Did you actually read what I posted? I said the type of thinking that birthed the Olympics is the same train of thought that led to WWI and to WWII. That is, nationalism and social darwinism, and those have a specific context. The Olympics are a product of their time, about proving your country has more gold medals and are therefore more superior to your rivals. That sort of "uber-mensch" mentality was usually measured physically, as even when it came down to smarts they were still physically measuring brain sections to determine that at the time.
zombie84 said:
before the birth of nation-states in the 19th century found a political vehicle under the guise of entertainment,
guise of entertainment??? it IS entertaining. it fun! deal with i.t
As I said, the purpose of the Olympics first and foremost was political, and it still is. It's not about the sport itself, otherwise people wouldn't be cheering for their own country regardless of the event or ability of its own athletes. It's about "my country" versus "your country", and that makes it a political competition which is justified by being entertaining.
zombie84 said:
so they resurrected a two thousand year old competition to excuse nationistic competition, and ultiumately eugenics.
eugenics??????
Yes, as I said, the Olympics were born out of the social darwinism movement. That movement is where the Nazi got their ideology for the holocaust, those ideas had been brewing since the late 19th century, and you can even see it in the writings of Nietzche (that's where his Super-Man theory came from). It's also no surprise that all of these things are tied up with the nationalism movement, which was still pretty new at the time.
zombie84 said:
but seriously, who the fuck cares if Bulgarians can jump higher than Norweigans?
its fun?
Athletic competition is fun. People wearing their flags and competing...what's the point? What's the point of specifically proving that a Bulgarian can jump higher than a Norweigan, for instance, rather than this exceptional individual can jump higher than this other exceptional individual? Does it means Bulgarians are better than Norweigans? If not, then what's the point of having everyone represent their country and wearing their flags? Why do we rank countries for their medals? It's the arbitrary nationalistic angle that doesn't make sense to me, and that's the entire point of the Olympics.
zombie84 said:
It's a stupid, stupid appendege of a time when there was slavery, eugenics and nationalism.
this statement is just asinine.
It's actually accurate if you knew a bit more about the politics of the time. The causes behind slavery didn't go away when Lincoln decided to make it illegal because it was a socio-political one and not something just in the law. That's why, even after slavery went away, you still had colonialism. And that's also where social darwinism came from, because now they could justify cultural superiority using science (they thought), and of course it's no surprise that nationalism as a movement comes out of the same time. And what do you know, around the same time they decided to use an ancient game competition to prove which country was better. And that train of thought persisted. That's one of the causes of WWI, and that line of thinking, which had been culturally ingrained for generations by the time, is what led in part to the Holocaust of WWII. And vestiges of that still survive because we still have nationism as personified by the Olympics (we also still have racism).
zombie84 said:
Also, when the Greeks competed it was at the city-state level,
that's because Greece was the only country involved!!! and please remember the ancient Greeks never considered Greece to be one country. They considered each city-state a separate country. So when Athens competed against Sparta, it was the equivalent of two nations competing against each other.

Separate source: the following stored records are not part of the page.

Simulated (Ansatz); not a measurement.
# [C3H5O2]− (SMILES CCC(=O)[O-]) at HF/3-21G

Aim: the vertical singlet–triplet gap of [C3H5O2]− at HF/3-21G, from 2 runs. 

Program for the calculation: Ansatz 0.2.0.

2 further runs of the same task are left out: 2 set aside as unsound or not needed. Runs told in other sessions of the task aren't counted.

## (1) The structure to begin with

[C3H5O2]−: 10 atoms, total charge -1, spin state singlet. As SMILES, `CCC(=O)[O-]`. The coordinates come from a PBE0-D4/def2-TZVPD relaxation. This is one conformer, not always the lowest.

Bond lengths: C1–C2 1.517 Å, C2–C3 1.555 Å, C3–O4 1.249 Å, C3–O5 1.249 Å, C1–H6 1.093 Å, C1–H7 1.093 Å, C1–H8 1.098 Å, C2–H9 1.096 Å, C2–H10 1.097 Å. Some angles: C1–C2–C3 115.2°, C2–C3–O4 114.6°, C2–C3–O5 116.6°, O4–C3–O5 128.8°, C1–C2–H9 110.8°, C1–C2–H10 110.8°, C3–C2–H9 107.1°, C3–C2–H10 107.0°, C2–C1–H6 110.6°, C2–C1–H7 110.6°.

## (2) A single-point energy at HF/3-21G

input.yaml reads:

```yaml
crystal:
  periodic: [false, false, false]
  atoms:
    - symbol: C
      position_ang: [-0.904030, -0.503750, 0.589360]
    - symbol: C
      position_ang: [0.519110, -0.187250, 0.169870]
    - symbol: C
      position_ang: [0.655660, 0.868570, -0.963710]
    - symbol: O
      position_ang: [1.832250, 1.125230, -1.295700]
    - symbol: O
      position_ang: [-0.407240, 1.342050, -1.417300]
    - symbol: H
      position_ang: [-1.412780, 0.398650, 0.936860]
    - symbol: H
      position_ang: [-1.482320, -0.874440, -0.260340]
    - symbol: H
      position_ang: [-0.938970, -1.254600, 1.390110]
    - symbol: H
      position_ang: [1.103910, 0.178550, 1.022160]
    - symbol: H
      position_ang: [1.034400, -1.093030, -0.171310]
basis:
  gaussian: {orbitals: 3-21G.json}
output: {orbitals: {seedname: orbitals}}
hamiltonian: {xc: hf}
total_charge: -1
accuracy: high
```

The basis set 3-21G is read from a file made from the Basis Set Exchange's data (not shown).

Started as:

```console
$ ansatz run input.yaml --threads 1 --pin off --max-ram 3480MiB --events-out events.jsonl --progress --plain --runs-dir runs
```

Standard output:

That was my whole point about geography. For a North American, it doesn't make sense for our countries to have a single team over such a huge expanse any more than it would be to have "Team EU" versus "Team West Asia."
zombie84 said:
so it would be like Los Angeles versus Berlin,
I supposed it could work, but there would be alot more Olympic teams required. You'd have to divide the USA, Canada, Russia, China, Australia?, Mexico? into dozens of different teams. It would get very complicated. To me, why not just keep the system that has worked for past over 100 years. Yeah, maybe it hold over from a different time, but so what? whatever evil things it might have fostered in the past, today it fostered peace.
Oh, it wouldn't really be practical, I was really just illustrating a point. Most countries in the world are about as big as some states in the US and smaller than most provinces in Canada, I think North American countries are the only example when it would be fairer to divide the competition into regional teams, i.e. one for each state, or divy major cities into city-states sized regions, sort of like they do in the NHL or NFL or any other sport organization around here.
zombie84 said:
and not USA versus Germany, which would seem nonsensical and idiotic to the ancient Greeks.
you sure about that? and even if it would seem nonsensical to them, so what?
For starters, there was no such thing as countries back then. And that's my whole point. The Greeks had allegiance to their city-state, because that is the geographic size that a real community can actually sustain, once you start getting bigger than that it becomes de-personalized or too complex because it's too large a region to pretend that everyone is similar or that everyone is from the same "place," which is my problem with the USA and Canada.
I'll give you a further example: here in Toronto we had in the 1990s a process called "amalgamation." This decided that the cities of North York, Scarborough, East York and Etobicoke were now actually part of the city of Toronto. It's been a social and political disaster, because the values and needs of someone living "downtown" (really, "Old Toronto", or Toronto circa 1980) are very different from the suburban culture of people living on the outer regions (which were not considered to be part of Toronto until around the 1990s and were formerly their own cities).
But it also underscores the more important point that I was making: "USA versus Germany" would not make sense to the ancient Greeks because there was no such thing as a country the way we understand that term today. The whole idea of a nation state is very, very recent. It came out of the modern era. And that's why I frankly don't give a shit. It's lines on a map, and as little as a few hundred years ago those lines and hence those countries didn't exist because there was no such thing as a nation-state until recently. When the Olympics first started there were lines on a map that said some people were Prussian. Well, Prussia doesn't exist any more--but the people that once called themselves Prussian still exist. But now their governments have convinced them that they are actually German and that they should be cheering for Germany, but depending on where they were some "Prussians" were living in land that now belongs to Poland, so those people are told to cheer for Poland because that's "their country." So people living in the same area a hundred years ago would be cheering for a different country's team, and it's just because the lines on the map changed for political reasons. And that's what it comes down to. Those map lines are completely arbitrary, and that's why the Olympics is just a politcal competition in the form of entertainment. But if you think about it, and if you know history, it is pretty nonsensical.
And that's why I don't buy into nationalism. It's all a bunch of bullshit at the end of the day, a modern device used by governments to essentially control people's allegiance. Borders exist as political entities but they aren't actually real. Nationalism has contributed to some of the worst things to have happened in the 20th century. I love atheletic competitions but when you step back from the nationistic fervor of the Olympics it doesn't really hold together.
At least it is fun though. That's why people buy it. But I'm more of a winter Olympics kind of guy.